Hackage reliability via mirroring

Duncan Coutts – Friday, 30 September 2016

TL;DR: Hackage now has multiple secure mirrors which can be used fully automatically by clients such as cabal.

In the last several years, as a community, we’ve come to greatly rely on services like Hackage and Stackage being available 24/7. There is always enormous frustration when either of these services goes down.

I think as a community we’ve also been raising our expectations. We’re all used to services like Google which appear to be completely reliable. Of course these are developed and operated by huge teams of professionals, whereas our community services are developed, maintained and operated by comparatively tiny teams on shoestring budgets.

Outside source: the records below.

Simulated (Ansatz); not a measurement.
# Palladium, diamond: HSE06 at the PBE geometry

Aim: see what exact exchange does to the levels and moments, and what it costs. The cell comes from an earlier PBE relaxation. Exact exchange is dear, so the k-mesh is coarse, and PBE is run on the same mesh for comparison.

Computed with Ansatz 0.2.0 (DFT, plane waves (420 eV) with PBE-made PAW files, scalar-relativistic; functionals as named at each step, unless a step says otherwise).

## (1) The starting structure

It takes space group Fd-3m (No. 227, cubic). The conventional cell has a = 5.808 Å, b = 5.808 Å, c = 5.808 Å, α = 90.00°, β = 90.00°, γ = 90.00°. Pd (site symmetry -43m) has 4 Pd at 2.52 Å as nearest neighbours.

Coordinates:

A path to greater reliability

Nevertheless, reliability is important to us all, and so there has been a fair bit of effort put in over the last few years to improve reliability. I’ll talk primarily about Hackage since that is what I am familiar with.

Firstly, a couple years ago Hackage and haskell.org were moved from super-cheap VM hosting (where our machines tended to go down several times a year) to actually rather good quality hosting provided by Rackspace. Thanks to Rackspace for donating that, and the haskell.org infrastructure team for getting that organised and implemented. That in itself has made a huge difference: we’ve had far fewer incidents of downtime since then.

Obviously even with good quality hosting we’re still only one step away from unscheduled downtime, because the architecture is too centralised.

There were two approaches that people proposed. One was classic mirroring: spread things out over multiple mirrors for redundancy. The other proposal was to adjust the Hackage architecture somewhat so that while the main active Hackage server runs on some host, the the core Hackage archive would be placed on an ultra-reliable 3rd party service like AWS S3, so that this would stay available even if the main server was unavailable.

The approach we decided to take was the classic mirroring one. In some ways this is the harder path, but I think ultimately it gives the best results. This approach also tied in with the new security architecture (The Update Framework – TUF) that we were implementing. The TUF design includes mirrors and works in such a way that mirrors do not need to be trusted. If we (or rather end users) do not have to trust the operators of all the mirrors then this makes a mirroring approach much more secure and much easier to deploy.

Where we are today

The new system has been in beta for some time and we’re just short of flipping the switch for end users. The new Hackage security system in place on the server side, while on the client side, the latest release of cabal-install can be configured to use it, and the development version uses it by default.

There is lots to say about the security system, but that has (1, 2, 3) and will be covered elsewhere. This post is about mirroring.

For mirrors, we currently have two official public mirrors, and a third in the works. One mirror is operated by FP Complete and the other by Herbert Valerio Riedel. For now, Herbert and I manage the list of mirrors and we will be accepting contributions of further public mirrors. It is also possible to run private mirrors.

Once you are using a release of cabal-install that uses the new system then no further configuration is required to make use of the mirrors (or indeed the security). The list of public mirrors is published by the Hackage server (along with the security metadata) and cabal-install (and other clients using hackage-security) will automatically make use of them.

Reliability in the new system

Both of the initial mirrors are individually using rather reliable hosting. One is on AWS S3 and one on DreamHost S3. Indeed the weak point in the system is no longer the hosting. It is other factors like reliability of the hosts running the agents that do the mirroring, and the ever present possibility of human error.

The fact that the mirrors are hosted and operated independently is the key to improved reliability. We want to reduce the correlation of failures.

Failures in hosting can be mitigated by using multiple providers. Even AWS S3 goes down occasionally. Failures in the machines driving the mirroring are mitigated by using a normal decentralised pull design (rather than pushing out from the centre) and hosting the mirroring agents separately. Failures due to misconfiguration and other human errors are mitigated by having different mirrors operated independently by different people.

So all these failures can and will happen, but if they are not correlated and we have enough mirrors then the system overall can be quite reliable.

There is of course still the possibility that the upstream server goes down. It is annoying not to be able to upload new packages, but it is far more important that people be able to download packages. The mirrors mean there should be no interruption in the download service, and it gives the upstream server operators the breathing space to fix things.